Thanks to the glorious boats that bear this name on their sterns, eight to be exact (three maxis and five IACCs – International America’s Cup Class), which still sail around the seas of the world. “Nowadays myths remain standing for a short time, swallowed up by the whirlwind of the web and social media,” Max Procopio, who was embarked on the Moor as a grinder, told us, “that was not the case then. The Moor of Venice remained in the collective imagination for a long time, just as it remained in the pages of newspapers, Italian and foreign.” The historical context was propitious: prosperity, money rolling in, the belief that Italy was the “seventh power” of the world. And a man who embodied the spirit of the times, Raul Gardini, visionary and used to taking risks.

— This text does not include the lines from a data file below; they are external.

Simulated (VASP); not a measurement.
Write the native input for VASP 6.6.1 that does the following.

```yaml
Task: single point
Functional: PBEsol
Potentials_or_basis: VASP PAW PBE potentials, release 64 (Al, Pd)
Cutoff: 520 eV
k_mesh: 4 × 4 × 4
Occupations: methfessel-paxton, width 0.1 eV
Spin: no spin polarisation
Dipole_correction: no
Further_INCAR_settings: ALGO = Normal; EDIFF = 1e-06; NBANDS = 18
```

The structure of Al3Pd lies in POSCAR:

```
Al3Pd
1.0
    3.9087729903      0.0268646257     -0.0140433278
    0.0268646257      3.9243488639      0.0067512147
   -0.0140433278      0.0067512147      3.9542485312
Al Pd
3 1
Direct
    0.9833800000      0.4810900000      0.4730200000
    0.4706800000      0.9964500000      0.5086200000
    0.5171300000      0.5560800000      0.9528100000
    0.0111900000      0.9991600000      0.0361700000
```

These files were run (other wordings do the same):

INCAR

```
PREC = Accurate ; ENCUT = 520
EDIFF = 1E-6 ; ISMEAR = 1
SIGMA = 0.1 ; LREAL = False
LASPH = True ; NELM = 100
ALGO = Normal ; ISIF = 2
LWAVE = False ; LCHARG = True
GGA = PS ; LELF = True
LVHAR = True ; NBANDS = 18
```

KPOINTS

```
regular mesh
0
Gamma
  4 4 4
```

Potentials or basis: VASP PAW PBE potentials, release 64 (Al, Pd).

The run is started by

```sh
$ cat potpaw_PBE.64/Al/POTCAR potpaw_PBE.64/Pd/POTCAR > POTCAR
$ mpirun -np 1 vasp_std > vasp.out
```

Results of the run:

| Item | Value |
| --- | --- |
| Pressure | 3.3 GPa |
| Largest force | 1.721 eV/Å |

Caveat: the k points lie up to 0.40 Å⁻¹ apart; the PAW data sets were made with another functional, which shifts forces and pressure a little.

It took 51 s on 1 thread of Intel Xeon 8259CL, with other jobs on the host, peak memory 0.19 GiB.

As at the entrepreneurial level (he distinguished himself by a “style” of strokes of genius, acquisitions, monopolies, which transformed the agricultural group of Serafino Ferruzzi, his son-in-law, into an industrial empire, Montedison), so in sailing. “When you were talking to him,” Procopio reveals, “everything seemed simple, even the most impossible of feats.” He was a good sailor, the Ravenna native: from his first small dinghies in his youth, he had moved on to the Finn, then to the high seas on boats designed by Dick Carter: the 11-meter Blu Optimist, the 13-and-a-half-meter Orca43, with which he won the 1971 Mediterranean Championship, the 15-meter laminated Naif with which he took part in the 1973 Admiral’s Cup. Then the meeting with Frers, then an assistant at Sparkman & Stephens, who oversaw the design of the first laminated wood maxi that would bear that mythical name, the Moor of Venice: it was Serafino’s gift to him and his brother-in-law Arturo Ferruzzi for their achievements at the entrepreneurial level.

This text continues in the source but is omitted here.